Event Logo Image

Summer Concert to Benefit the
Tuition Assistance Fund at Falmouth Academy

Grammy Winner

Paul Winter

and Pianist 

Henrique Eisenmann

August 28, 2022 • 7:00 PM
Outdoors on the Simon Center Lawn • Falmouth Academy

-----------------------------------------------------------------------------------------------

Soprano saxophonist Paul Winter is one of the pioneers of world music. In addition to combining elements of African, Asian, Latin, and Russian music with American jazz, Winter was one of the first to incorporate the sounds of nature and wildlife into his compositions. Winter was initially rooted in the jazz tradition. Although he majored in English composition at Northwestern University in Chicago, he frequented the city’s jazz clubs. With his college band, the Paul Winter Sextet, he won the Intercollegiate Jazz Festival competition in 1961, and was signed by John Hammond to Columbia Records, recording a self-titled debut album that December. In 1962, a cultural exchange tour of 23 countries of Latin America, sponsored by the U.S. State Department, opened Winter’s ears to a broader world of music. The success of the tour led to an invitation from Jacqueline Kennedy to play at the White House, and the Sextet’s concert on November 19, 1962, was the first ever presented by a jazz group there.

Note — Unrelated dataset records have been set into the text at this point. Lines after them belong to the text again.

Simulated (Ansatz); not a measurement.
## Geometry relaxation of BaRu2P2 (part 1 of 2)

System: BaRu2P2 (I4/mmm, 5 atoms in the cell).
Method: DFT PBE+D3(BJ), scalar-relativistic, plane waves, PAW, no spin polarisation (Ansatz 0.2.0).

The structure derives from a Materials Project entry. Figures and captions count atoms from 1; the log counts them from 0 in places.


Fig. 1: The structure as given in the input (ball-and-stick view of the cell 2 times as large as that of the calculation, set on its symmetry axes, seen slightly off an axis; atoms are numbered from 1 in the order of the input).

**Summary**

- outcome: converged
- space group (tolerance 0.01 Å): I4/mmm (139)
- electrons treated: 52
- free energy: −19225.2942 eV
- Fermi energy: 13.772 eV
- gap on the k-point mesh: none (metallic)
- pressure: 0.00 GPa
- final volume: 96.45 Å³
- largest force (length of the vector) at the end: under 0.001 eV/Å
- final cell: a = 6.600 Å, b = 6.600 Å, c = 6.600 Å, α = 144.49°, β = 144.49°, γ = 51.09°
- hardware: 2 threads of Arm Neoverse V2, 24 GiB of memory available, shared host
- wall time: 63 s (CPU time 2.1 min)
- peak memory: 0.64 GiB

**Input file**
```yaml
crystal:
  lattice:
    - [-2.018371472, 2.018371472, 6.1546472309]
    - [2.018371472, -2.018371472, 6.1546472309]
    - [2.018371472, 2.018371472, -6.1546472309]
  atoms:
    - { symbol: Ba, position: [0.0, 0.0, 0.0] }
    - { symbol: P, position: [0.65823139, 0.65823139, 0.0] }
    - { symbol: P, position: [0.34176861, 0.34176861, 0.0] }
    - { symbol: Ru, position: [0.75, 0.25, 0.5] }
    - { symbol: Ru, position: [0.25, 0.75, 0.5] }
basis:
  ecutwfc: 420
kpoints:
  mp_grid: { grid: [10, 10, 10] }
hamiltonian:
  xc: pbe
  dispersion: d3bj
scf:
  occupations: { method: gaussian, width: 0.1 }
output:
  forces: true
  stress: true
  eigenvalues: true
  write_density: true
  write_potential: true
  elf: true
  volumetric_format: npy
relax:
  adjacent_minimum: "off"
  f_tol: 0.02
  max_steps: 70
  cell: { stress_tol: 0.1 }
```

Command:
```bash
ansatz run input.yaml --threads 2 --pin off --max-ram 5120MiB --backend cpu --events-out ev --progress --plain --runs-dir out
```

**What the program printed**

Winter was so captivated by Brazilian music that he returned to Rio to live for nearly a year in 1964 and 1965, during which time he recorded albums with Carlos Lyra, Luiz Bonfa, The Tamba Trio, Roberto Menescal and Oscar-Castro-Neves. In 1967 he formed the Paul Winter Consort, as a forum for the whole range of music he had come to love, borrowing the group’s name from the house bands of the Elizabethan Theatre of Shakespeare’s time. The Consort recorded three albums for A&M Records between 1968 and 1970. Icarus, a masterpiece that serves as a bridge between small-combo jazz and world music, was recorded in 1971, produced by George Martin, who called it “the finest record I have ever made.” Considering that Martin produced nearly all the albums of the Beatles, the remark carried much importance. In 1972, with cellist David Darling, Winter organized a new ensemble, and original band members Ralph Towner, Paul McCandless, Collin Walcott and Glen Moore launched their experimental jazz band Oregon.The sounds of nature fascinated Winter, who first heard the songs of humpback whale in 1968, and was beguiled by their poignant and complex vocalizations. Winter and the Consort combined the sounds of whales, wolves, and birds with their acoustic improvisations on their next recording, Common Ground, the first album to blend musical influences from around the globe with voices from nature. In 1980, Winter and the group became artists-in-residence at New York City’s “green” cathedral, St. John the Divine, the world’s largest Gothic cathedral, and launched their own record label, Living Music. While many of these albums have been recorded in a studio that Winter built in a barn, the Paul Winter Consort has recorded in such locales as the Cathedral, the General Assembly of the United Nations, and the Grand Canyon.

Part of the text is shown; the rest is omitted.